Federal Reserve Chairman Alan Greenspan on Thursday expressed concern over the risks posed to financial markets by the concentration of the $142- trillion derivatives market in the hands of a few investment banks.
Greenspan repeated his usual praise for derivatives, saying their benefits materially outweighed their risks. He said the instruments had insulated the financial system from the bursting of the stock market bubble and from the economy’s troubles.
But, for the first time, he detailed the potential disruptions to financial markets if one of the major derivatives dealers had to exit the market, and he called for more meaningful disclosure of derivatives use.

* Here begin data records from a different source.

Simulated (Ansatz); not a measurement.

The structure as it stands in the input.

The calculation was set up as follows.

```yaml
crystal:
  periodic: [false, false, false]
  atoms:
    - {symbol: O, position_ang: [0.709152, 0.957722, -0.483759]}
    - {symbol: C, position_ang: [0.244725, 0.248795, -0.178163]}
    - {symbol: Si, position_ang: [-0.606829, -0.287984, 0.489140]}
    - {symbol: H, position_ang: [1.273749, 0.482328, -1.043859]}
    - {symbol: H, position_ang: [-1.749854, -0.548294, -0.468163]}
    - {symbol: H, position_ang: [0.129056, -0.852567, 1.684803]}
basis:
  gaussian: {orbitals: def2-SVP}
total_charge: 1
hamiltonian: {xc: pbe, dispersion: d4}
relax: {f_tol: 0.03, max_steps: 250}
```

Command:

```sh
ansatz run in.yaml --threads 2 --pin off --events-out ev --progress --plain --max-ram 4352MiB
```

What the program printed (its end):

“I do not wish to suggest that I am entirely sanguine with respect to the risks associated with derivatives,” Greenspan said at a conference organized by the Chicago Federal Reserve Bank.
Greenspan repeated his opposition to regulating derivatives, but said heavy concentration in the market “gives me and others some pause.”
“If a major dealer exited and other dealers were unwilling to fill the void, the liquidity of the market likely would be impaired,” Greenspan said.
Derivatives are contracts based on underlying securities or other variables, such as interest rates and currencies, that allow users to protect against risks or to make highly leveraged bets. They are used widely by financial and nonfinancial companies.
In March, billionaire investor Warren Buffett stirred worries about derivatives by branding them financial “weapons of mass destruction.” Such fears have been fanned by notable derivatives-related scandals such as the near collapse of the hedge fund Long-Term Capital Management in the late 1990s, which destabilized financial markets.